Capitol 2830
Producer: Kelly Gordon

Track listing: Mississippi Delta / I Saw an Angel Die / Chickasaw County Child / Sunday Best / Niki Hoeky / Papa, Won’t You Let Me Go to Town with You / Bugs / Hurry, Tuesday Child / Lazy Willie / Ode to Billie Joe

Bobbie-gentry-Ode-to

October 14, 1967
2 weeks

Arranger/conductor Jimmie Haskell, whose first claim to fame was his work with Ricky Nelson, still remembers the call. “A producer named Kelly Gordon called me and said, ‘Come on over, because I just signed a girl and I want you to throw some strings on her record.'” When Haskell reported to Capitol Records studios, he was introduced to a young singer named Bobbie Gentry. “I was told that Capitol had just brought a master from her called ‘Mississippi Delta,’ which was a gravel-voiced Southern rocker,” Haskell says. However, it wasn’t that song that would take Gentry to the top of the single and album charts. It was the track that was supposed to be the B-side, “Ode to Billie Joe,” which featured Gentry singing and playing a five-string Martin guitar.

Without giving any specific instructions, Gordon asked Haskell to cover the B-side with strings “so we won’t be embarrassed to release it.” In his previous arranging stints, Haskell was provided with demos to serve as a guide. “So I had to come up with my own thoughts on the song,” Haskell says. “To me it sounded like a movie, because the song has a great story. I used the strings like I was scoring a film, to heighten the images that she was singing about.”

Shortly after the record was finished, the A&R staff at Capitol met and decided that “Ode to Billie Joe” should be an A-side, except there was one minor problem: the song, which ran four minutes and 15 seconds, was longer than the usual single. “Voyle Gilmore, who was the head of A&R for Capitol Records, asked Kelly why he made the single so long,” Haskell recalls. “So Kelly asked him why he decided to make it the A-side.”

As it turned out, the length wasn’t a problem. On August 26, 1967, less than a month after the song debuted on the Hot 100, “Ode to Billie Joe” hit Number One. Its popularity set the stage for Gentry’s hit album, named for the Number One single.

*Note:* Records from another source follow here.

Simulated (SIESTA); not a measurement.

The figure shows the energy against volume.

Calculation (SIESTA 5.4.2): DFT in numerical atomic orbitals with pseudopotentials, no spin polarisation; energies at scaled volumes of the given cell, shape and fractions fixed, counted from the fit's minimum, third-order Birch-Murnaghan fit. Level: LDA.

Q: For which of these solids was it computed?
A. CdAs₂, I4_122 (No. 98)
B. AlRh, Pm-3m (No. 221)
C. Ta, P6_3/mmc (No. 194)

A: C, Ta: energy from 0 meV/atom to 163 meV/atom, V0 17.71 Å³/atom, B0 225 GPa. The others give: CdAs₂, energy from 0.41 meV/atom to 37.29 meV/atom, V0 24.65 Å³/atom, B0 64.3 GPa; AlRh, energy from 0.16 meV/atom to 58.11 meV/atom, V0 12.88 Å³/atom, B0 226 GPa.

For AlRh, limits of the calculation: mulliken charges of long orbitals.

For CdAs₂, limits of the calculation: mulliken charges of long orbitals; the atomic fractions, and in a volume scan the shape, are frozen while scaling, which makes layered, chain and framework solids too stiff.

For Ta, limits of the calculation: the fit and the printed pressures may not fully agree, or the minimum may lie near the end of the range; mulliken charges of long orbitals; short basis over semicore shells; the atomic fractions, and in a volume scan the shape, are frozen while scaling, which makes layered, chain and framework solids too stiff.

With the single already burning up the charts, the album was recorded quickly. “I did the tracks in a double session in one day,” Haskell says. “After I finished conducting the arrangements, Bobbie did the vocals and then Kelly did the mixdowns. The entire album was completed in approximately a week. The artwork took longer than that,” Haskell quips.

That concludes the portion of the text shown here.